The past several years have been a bit of a rollercoaster for potential changes to the regulatory landscape for advisors. In the aftermath of the financial crisis, there was discussion of imposing a fiduciary duty on financial advisors as a part of the Dodd-Frank legislation, though it was ultimately scaled back to just a study on the issue under Section 913. Given that the study confirmed there was widespread confusion on the issue of standards for advisors, the Dodd-Frank legislation also authorized the SEC to promulgate new rules to lift the standard for advisors to one "no less stringent" than the Investment Advisers Act, though at this point it remains to be seen whether such a "uniform fiduciary standard" will ultimately be issued, the terms of its standards, and what organization will be responsible for it, especially given the Registered Investment Adviser industry's opposition to FINRA as a potential regulator.

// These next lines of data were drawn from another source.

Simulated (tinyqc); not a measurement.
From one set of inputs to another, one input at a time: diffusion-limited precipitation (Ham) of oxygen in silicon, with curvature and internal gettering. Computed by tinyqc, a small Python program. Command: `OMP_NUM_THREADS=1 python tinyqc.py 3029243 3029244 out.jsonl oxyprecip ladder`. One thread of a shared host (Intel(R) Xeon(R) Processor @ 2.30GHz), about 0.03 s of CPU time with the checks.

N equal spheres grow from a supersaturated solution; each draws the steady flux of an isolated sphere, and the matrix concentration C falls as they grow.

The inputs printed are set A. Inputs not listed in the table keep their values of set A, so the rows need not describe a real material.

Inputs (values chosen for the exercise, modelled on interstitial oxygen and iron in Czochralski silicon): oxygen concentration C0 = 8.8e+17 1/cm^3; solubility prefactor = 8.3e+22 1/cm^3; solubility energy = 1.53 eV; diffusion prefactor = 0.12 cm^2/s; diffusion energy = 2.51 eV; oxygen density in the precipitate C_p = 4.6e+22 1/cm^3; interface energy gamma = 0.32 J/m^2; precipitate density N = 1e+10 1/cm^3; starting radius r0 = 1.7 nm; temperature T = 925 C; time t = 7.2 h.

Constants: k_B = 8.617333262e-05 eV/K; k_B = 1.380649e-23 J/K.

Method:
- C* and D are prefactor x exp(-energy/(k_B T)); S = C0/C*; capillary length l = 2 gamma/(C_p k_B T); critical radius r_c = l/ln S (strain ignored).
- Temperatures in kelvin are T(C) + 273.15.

In this context, the recent release of FINRA's "Report on Conflicts of Interest" is all the more striking, as discussed in today's guest post by regulatory lobbyist and expert Duane Thompson. In its report, FINRA takes a surprisingly candid look at the conflicts of interest rife within the brokerage industry, suggesting many times that brokers may need to adjust their compliance processes and procedures to fit a standard more consistent with the best interests of the customers.
What's notable about this FINRA report is not merely the details of the conflict of interest discussion itself - for which Thompson provides an excellent summary - but the fact that in writing it, we may be witnessing an historic shift in FINRA's positioning on the issue. After all, if the reality is that a fiduciary standard is inevitable, FINRA risks being made irrelevant altogether if it can't demonstrate that it is capable of regulating financial advisors in a future fiduciary world. Accordingly, while the Report on Conflicts of Interest never actually uses the word "fiduciary" even once, it seems clear that FINRA is beginning to take steps to lift the standards for brokers, likely in no small part to help demonstrate that it is capable of regulating a clients'-interests-first fiduciary standard for advice, as FINRA tries once again to position itself as a future regulator of all financial advisors, albeit under what would be a higher uniform standard than what exists today.